Monday, December 30, 2019

Handy Man

If you wait long enough, all jokes wind up coming true!

You might remember this one from the 90s:

A guy is having dinner with a friend in a restaurant when he needs to call a third person. He punches the palm of his left hand with his right index finger ten times, and then holds his left hand up by his ear and mouth and completes his phone call, after which he excuses himself to go to the mens' room.

He comes back to the table and his buddy says he's got toilet paper stuck to his shoe.

The guy looks down and says, "Oh! I'm getting a fax!"

It was hilarious in 1994, but we never thought we'd see the day when someone would implant their car key in their hand, but now we have.

Unlike your 1958 DeSoto, a lot of cars today don't have a traditional key to start the engine and make them go. Just a digital fob will allow you to push a button and be on your way to the mini-mall.  But why carry that cardkey around when you can be like Ben Workman, of Provo, Utah?

Ben has had 4 chips implanted in his hands. One of them unlocks the Tesla, one opens doors where he works, one logs his computer on and off, and one shares information with Apple Pay and Google Pay.

This man does not like to carry a wallet or keyring!

He told the TV news out in Provo, "I play tricks on people who don`t know I have it in my hand. I try and convince them a banana is the key and then I hold a banana up and [the chip] unlocks the door."

Another old joke:
  Sir, you have a banana in your ear.
  I'm sorry, I can't hear you. I have a banana in my ear.
He had someone in the family install most of the handchips, but he needed to go to a piercing studio to put the car key in there.

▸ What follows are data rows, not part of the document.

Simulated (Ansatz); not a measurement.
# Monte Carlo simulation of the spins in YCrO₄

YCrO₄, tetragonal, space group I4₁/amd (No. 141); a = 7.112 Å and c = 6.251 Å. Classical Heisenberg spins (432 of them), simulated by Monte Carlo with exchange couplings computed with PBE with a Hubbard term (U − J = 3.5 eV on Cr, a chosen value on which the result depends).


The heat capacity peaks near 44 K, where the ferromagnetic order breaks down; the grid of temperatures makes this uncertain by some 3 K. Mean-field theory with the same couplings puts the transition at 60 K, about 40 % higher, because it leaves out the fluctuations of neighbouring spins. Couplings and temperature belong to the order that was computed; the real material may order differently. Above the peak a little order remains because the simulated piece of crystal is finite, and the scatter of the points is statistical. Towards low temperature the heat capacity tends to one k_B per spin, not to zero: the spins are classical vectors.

Always the joker, Ben says he had a magnet stuck in his left hand for magic tricks, like the always popular sawtooth-picture-hanger trick.

So here we are, America, as we approach 2020: half the people are afraid that the government in trying to implant microchips in the nape of their necks so they can be tracked, and people in Utah are sticking magnets in their hands to perform acts of legerdemain.

Phone call for you! Take it on your other hand.